Today, there will be the free outdoor concert, organized by Björk to promote environment protection. Sigur Rós and Ghostigital will also be playing. Today, from 5 pm and 10 pm in Laugardalur park in central Reykjavík, the National Geographic channel will be having live coverage of the event.
Árni and Unnur took me to the Nature Concert at the Reykjavik botanical gardens. There we saw Sigor Ros, Bjork, and some other Icelandic musicians like Ghostigital and Olif Arnans. Bjork was by far the best. Her performance was electric. Here are some videos and pictures I took at the concert:
I'm going to compile the pictures I've taken in Iceland into a picture book. I've taken quite a few while I've been here. The weather has been wonderful -almost constant sun. With all that great light, I've managed to take nice pictures.

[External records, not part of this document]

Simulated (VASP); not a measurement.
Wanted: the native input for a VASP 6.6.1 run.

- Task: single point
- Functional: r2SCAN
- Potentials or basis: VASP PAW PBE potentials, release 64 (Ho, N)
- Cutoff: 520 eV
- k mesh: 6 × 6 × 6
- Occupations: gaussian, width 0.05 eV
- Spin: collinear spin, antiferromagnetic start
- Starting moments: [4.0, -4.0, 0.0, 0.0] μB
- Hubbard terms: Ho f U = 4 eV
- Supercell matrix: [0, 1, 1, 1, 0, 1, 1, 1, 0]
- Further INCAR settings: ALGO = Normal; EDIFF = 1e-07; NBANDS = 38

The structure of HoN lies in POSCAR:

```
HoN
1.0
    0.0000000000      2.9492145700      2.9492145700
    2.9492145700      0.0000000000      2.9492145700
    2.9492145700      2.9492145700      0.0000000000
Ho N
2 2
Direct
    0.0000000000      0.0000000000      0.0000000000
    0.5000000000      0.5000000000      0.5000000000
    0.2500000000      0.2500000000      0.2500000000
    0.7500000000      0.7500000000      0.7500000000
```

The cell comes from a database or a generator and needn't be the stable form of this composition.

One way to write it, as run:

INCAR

I'm drawing up some ideas about living in Reykjavik. Perhaps using the Nancy Eats Food comic style for inspiration. The two in mind will poke a bit of fun at the summer culture in Reykjavik. Maybe touch on the ridiculous street style later on. The final goal would be to get a bit of income off of these babies. Maybe have them printed in an English language newspaper. I would love some money right now.
I've been using life drawing as a way of brainstorming for my animation installations. I've found it to be a tool for mapping surfaces. The city's, in this case. A great jumping off point, I've already planned several ideas for animation. I have three installation projects planned, out of four. I'll start animating for next week.
Everything should be in order by the time I move in. I would like to start projecting the first weekend of my residency. Shooting for a completed projection every weekend, for the remaining weeks I'll be staying there.
My normal dietary elements such as fruits and vegetables, are the most expensive foods to buy in Iceland. Dammit. To conserve change, my diet has shifted towards smoked fish, bread, cheese, and milk. The cheapest, simplest foods to buy. I'm feeling rocks and knives in my gastrointestinal system. Oh.
The results are either quarts of sauce, or bright red bricks. I'm charming to live with when I leave the restroom smelling of death.
In the summer of 2006, I moved to Iceland from the United States. This trip was my first time away from home; I was 19.
I lived with an Icelandic family on the border of Kópavogur and Reykjavík where I helped around the house, babysitting the two youngest children, and my Icelandic family, in turn, introduced me to Icelandic culture. The first of our many trips together was to the local swimming pool.
Walking through the turn stales, I found myself alone in a large, white room, filled with lockers and pale white butt cheeks. It felt like a nudist colony had harpooned me in the face. People were getting naked—very naked. Right next to me, even. I could see their butt pimples. One, two, three, four…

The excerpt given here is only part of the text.